-->

Missouri, Kansas Cited for Barriers to Entry Among Low-Income Entrepreneurs


By Dennis Boone



Kansas City may want to think of itself as the Entrepreneurial Capital of America, but if it is, it’s an oasis in a two-state desert of regulations that stifle entrepreneurship among the poor.

That’s according to a new report assessing conditions that prohibit low-income residents from becoming entrepreneurs. It ranked Missouri No. 44 and Kansas No. 46, suggesting that residents of the two states face greater barriers if they hope to escape poverty by opening their own businesses.

The study was authored by Stephen Slivinski, a senior research fellow at Arizona State University’s Center for the Study of Economic Liberty. It found that, in general, states with more occupations requiring licensure and other conditions for start-up had lower rates of entrepreneurship. Slivinski, relying in part on data from the Kauffman Foundation, found that Colorado, Vermont and New Mexico had the highest levels of entrepreneurship among low-income residents, each exceeding a rate of 700 low-income entrepreneurs per 100,000 population.
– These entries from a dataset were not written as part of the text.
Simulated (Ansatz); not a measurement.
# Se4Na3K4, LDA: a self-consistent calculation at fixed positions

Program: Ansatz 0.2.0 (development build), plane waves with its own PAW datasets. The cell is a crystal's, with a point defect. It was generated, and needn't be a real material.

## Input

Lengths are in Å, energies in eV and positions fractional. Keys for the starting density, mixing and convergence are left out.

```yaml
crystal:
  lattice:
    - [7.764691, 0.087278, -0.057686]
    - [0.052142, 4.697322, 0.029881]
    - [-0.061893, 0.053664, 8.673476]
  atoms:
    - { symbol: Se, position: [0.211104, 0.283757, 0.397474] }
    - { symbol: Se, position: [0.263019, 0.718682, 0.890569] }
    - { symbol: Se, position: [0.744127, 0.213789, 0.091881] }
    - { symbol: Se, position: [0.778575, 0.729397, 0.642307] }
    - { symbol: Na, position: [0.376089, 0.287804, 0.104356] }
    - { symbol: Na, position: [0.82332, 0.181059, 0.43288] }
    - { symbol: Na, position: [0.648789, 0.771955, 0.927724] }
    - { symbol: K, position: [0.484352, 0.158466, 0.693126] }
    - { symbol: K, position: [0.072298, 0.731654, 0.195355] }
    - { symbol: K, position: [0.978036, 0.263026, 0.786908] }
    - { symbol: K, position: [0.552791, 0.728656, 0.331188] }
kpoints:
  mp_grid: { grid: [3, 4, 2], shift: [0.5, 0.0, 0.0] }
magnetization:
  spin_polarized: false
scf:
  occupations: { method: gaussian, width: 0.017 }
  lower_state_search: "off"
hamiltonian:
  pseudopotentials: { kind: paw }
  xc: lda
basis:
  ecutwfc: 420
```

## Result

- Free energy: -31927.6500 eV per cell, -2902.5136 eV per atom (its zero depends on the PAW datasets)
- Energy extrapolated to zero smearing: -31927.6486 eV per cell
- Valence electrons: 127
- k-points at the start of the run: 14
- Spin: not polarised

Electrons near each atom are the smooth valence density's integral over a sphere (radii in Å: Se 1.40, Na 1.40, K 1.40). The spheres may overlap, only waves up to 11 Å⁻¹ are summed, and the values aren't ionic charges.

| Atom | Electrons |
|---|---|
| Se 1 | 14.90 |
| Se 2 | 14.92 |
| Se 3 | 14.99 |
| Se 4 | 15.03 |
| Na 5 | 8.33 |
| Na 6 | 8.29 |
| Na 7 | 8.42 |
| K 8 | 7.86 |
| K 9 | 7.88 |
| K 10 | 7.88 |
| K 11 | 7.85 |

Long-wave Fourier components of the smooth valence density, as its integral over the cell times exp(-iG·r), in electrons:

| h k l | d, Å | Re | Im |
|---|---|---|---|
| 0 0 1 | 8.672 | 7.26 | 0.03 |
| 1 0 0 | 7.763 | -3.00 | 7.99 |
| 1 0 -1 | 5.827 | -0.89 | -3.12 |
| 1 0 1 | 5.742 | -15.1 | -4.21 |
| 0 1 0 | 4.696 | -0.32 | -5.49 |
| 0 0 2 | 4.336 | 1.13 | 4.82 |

Kansas, by contrast, had just 180 low-income entrepreneurs per 100,000 residents, while the rate for Missouri wasn’t much higher, at 220 per 100,000. Mississippi easily brought up the rear among the 50 states, with a rate of 100 per 100,000.

The report offered a broad policy solution: “Reforms to state occupational licensing laws are vital to improving the rate of entrepreneurship among low-income workers,” it concluded. “Those reforms should include the sunsetting of existing licensing arrangements and the creation of a private certification system to replace the current government-driven one.”